The Path to Soul Rest - Humility
- Russell Semon
- Oct 2
- 2 min read

When stress rises, most of us reach for quick fixes—better time management, healthier habits, or a weekend away. Those things help, but the deeper question isn’t what we do about stress, it’s who we are when we face it. Proverbs 4:23 puts it this way: “Keep your heart with all vigilance, for from it flow the springs of life.” Our identity shapes how we respond to pressure more than any strategy ever could.
The poet Matthew Arnold observed that people often live “trick’d in disguises, alien to the rest of men, and alien to themselves.” Stress has a way of pushing us into those disguises. Instead of sharing what’s really happening inside, we wear masks: the “I’ve got it all together” look, or the quiet acceptance that says, “This is just the burden I must carry.” Yet hiding behind appearances doesn’t bring relief—it only deepens our restlessness. Vulnerability, though difficult, is often the very thing that allows us to step out from behind the mask and breathe again.

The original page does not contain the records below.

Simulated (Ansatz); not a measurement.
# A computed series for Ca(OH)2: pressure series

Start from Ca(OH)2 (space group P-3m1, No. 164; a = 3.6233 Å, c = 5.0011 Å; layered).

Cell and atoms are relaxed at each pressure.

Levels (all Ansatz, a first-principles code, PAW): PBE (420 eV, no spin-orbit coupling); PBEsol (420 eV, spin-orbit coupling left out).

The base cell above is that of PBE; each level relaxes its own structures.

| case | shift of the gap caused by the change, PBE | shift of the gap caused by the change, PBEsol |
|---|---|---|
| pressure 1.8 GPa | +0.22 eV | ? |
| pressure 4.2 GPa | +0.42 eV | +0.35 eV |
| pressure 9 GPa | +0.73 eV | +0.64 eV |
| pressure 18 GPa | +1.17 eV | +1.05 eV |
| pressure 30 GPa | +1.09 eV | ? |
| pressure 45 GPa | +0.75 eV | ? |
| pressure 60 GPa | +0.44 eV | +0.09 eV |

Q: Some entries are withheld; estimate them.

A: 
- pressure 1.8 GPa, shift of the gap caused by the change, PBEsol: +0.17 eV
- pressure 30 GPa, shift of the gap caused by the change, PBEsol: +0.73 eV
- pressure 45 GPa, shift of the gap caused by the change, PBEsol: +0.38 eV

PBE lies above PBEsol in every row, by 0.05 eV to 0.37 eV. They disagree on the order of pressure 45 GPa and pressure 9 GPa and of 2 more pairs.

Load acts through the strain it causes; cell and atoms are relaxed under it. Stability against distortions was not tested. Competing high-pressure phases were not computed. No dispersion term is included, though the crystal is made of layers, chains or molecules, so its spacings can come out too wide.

The apostle Paul knew this kind of pressure. He described his life as “hard pressed on every side, but not crushed; perplexed, but not in despair; persecuted, but not abandoned; struck down, but not destroyed” (2 Cor. 4:8–9). What gave him such resilience? His identity was rooted in Christ, not in his own strength. Paul lived out of humility, freely admitting his weakness and leaning on God’s grace. That posture not only kept him standing, it gave him contentment. He wrote, “I have learned to be content whatever the circumstances… I can do all this through him who gives me strength” (Phil. 4:11–13). Paul’s rest wasn’t circumstantial—it was soul-deep.
This is the heart of stress: pride tells us, “It’s all on me. I must hold this together.” That’s why the load feels crushing. Humility, by contrast, acknowledges our limits and turns to God for strength. Jesus himself ties humility to rest when he says, “I am gentle and humble in heart… and you will find rest for your souls” (Matt. 11:29). Pride fuels striving, comparison, and exhaustion. Humility frees us to depend on Christ, to rest, and to be restored.
So the question is: when was the last time you experienced true soul rest—not just a break, but deep rest in God? What would it look like this week to take off the disguise, lay down the burden of self-striving, and open yourself to his rest? Because the real solution to stress isn’t more clever strategies.
It’s humility—the path to soul rest.